Thanks, Tank-builder.

 

Of late, I have been working with one of my state's agencies (the one which's tasked  with assisting the disabled to find employment) and surprisingly, they've been helpful.  I say surprisingly because in 2008 and 2009, they were more focused on getting me to watch a clientel-based testimonial video before they'd help me, and when I had  the guts to say that the wasted 50 minutes that I would watch the video would be better  spent working with a counselor finding a job, they informed me I had PTSD.

 

This time out though, they have agreed to buy me a iPad which  has a type to speak capability and a smartphone, and to  pay to upgrade my wardrobe and they've hired a resume-writing service to rewrite my  resume.  For the first time since 2008, I have real hope that I will go back to work.

  • Member since
    September 2012
Posted by GMorrison on Saturday, November 23, 2019 1:10 PM

Don Stauffer

My dream job was to be an astronaut (even though the term had not yet been invented).  My heros were Yeager, Everest, Kinchlowe, and X-plane pilots.  But other heros were the guys that built research rockets and spacecraft- Goddard, von Braun (I got to meet him one day) and JPL founders.  Air Force convinced me I could not fly an airplane well enough to be a test pilot so I left AF and decided to go into aerospace industry.  It was my second best dream job and I ended up loving it. If I had to do life over again I'd do the same thing.

 

 

The latest A&S has a short article about Frank Malina.Got me interested in the new book abt him.

 Modeling is an excuse to buy books.

 

  • Member since
    January 2015
Posted by PFJN on Friday, November 22, 2019 7:45 PM

Hi,

I don't know if I ever had a dream job, but I guess I'm pretty happy with how things turned out for me. 
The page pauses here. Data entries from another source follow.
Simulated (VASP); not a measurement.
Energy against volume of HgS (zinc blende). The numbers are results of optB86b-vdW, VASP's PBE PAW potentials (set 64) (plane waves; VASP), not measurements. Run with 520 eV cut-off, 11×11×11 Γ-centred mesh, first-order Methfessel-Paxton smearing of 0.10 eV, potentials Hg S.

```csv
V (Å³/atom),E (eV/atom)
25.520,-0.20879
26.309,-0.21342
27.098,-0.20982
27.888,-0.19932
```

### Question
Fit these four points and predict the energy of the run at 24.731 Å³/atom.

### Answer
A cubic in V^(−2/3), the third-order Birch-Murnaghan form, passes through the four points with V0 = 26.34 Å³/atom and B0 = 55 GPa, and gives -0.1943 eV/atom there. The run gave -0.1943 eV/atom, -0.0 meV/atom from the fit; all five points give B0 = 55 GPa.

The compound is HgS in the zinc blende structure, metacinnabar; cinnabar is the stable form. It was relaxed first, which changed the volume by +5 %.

Long story short. I came down with acute appendicitis senior year of high school and missed two weeks (It would have actually been three, but since one of the weeks was spring break I got to spend that recuperating as well).

Anyway, after spending a few years at a local college (UT Arlington) I manged to find out about a school that taught only Naval Architecture and Marine Engineering that I was lucky enough to get into, though none of the credits transferred (since it was such a small school all students took pretty much the exact same course - with the possible exception of one or two electives). 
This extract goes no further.